Moscow has stepped up a winter campaign against Ukraine's battered energy system while grinding forward on the battlefield, as Kyiv faces US pressure to secure peace after nearly four years of war, amid scant signs the Kremlin wants to stop fighting.
Drone and missile strikes killed four people on Tuesday - three in the southeastern city of Zaporizhzhia and one in the Kyiv region surrounding the capital. Other regions in the east, south and north of Ukraine also came under attack.
The attack was Russia's second this month on the Ukrainian capital. Tens of thousands of emergency workers have been toiling round the clock to restore power and heating, with overnight temperatures dipping to minus 13C.
"In Kyiv alone, as of this evening, more than one million households remain without power," President Volodymyr Zelenskiy said in his nightly video address.
"And a significant number of buildings have no heating, more than 4000 apartment buildings."
The president said he wanted his government to provide an "action and decision plan" on stabilising services by Wednesday.
Deputy Prime Minister Oleksiy Kuleba said 68 repair brigades had been deployed in Kyiv. More than 1400 emergency stations enabled residents to keep warm and charge electronic devices.
The United Nations' atomic watchdog said several substations critical for nuclear safety were affected by the attack, while power lines to some other nuclear plants were impacted. Ukraine gets well over half of its electricity from nuclear power.
The Chernobyl plant lost all off-site power on Tuesday, the International Atomic Energy Agency added. Kyiv later said the plant had been reconnected.

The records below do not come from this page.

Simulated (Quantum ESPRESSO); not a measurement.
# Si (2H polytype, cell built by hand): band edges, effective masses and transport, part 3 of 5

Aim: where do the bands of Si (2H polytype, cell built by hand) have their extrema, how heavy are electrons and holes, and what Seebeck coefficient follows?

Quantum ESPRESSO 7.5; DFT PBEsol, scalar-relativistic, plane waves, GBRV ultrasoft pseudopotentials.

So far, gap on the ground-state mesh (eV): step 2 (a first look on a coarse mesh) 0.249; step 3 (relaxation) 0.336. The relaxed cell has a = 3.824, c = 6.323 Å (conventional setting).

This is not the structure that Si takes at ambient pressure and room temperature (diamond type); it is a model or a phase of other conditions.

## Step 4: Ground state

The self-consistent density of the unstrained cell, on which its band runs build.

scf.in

Ukrainian officials had warned in recent days that Moscow would target nuclear-related facilities.
"While Russian officials speak about the 'importance' of power lines, their forces deliberately strike substations, directly endangering nuclear safety," said Foreign Minister Andrii Sybiha.
Grid operator Ukrenergo said Russia's attack, which Ukraine said had included more than 330 drones and nearly three dozen missiles, targeted both power generation and distribution.
Authorities in the northern region of Chernihiv bordering Russia said 87 per cent of the population was without power.
Russia said it had attacked military-industrial, energy and transport targets in support of the army.
Tuesday's strikes followed a new round of peace talks at the weekend between US and Ukrainian officials in a US-backed diplomatic push for which Russia has shown little enthusiasm.
In the Swiss resort of Davos, where the World Economic Forum meetings are taking place, envoys for US President Donald Trump and Russian President Vladimir Putin said their meeting on a possible peace deal to end the war had been "very positive" and "constructive".
Zelenskiy urged the US to pile more pressure on Moscow, saying it had "not yet had the strength" to stop Russia.
"Can America do more? It can, and we really want this, and we believe that the Americans are capable of doing this," he told reporters in a WhatsApp media chat.
Zelenskiy said some of the Russian missiles fired on Tuesday had been produced this year and called for tougher sanctions on Moscow to curb its military production.
He said he was ready to travel to Davos if Washington was ready to sign documents on security guarantees for Ukraine and a post-war prosperity plan.
The power and heating cuts have forced Kyiv residents to bundle up inside their homes and improvise ways to stay warm, such as heating bricks or pitching tents indoors.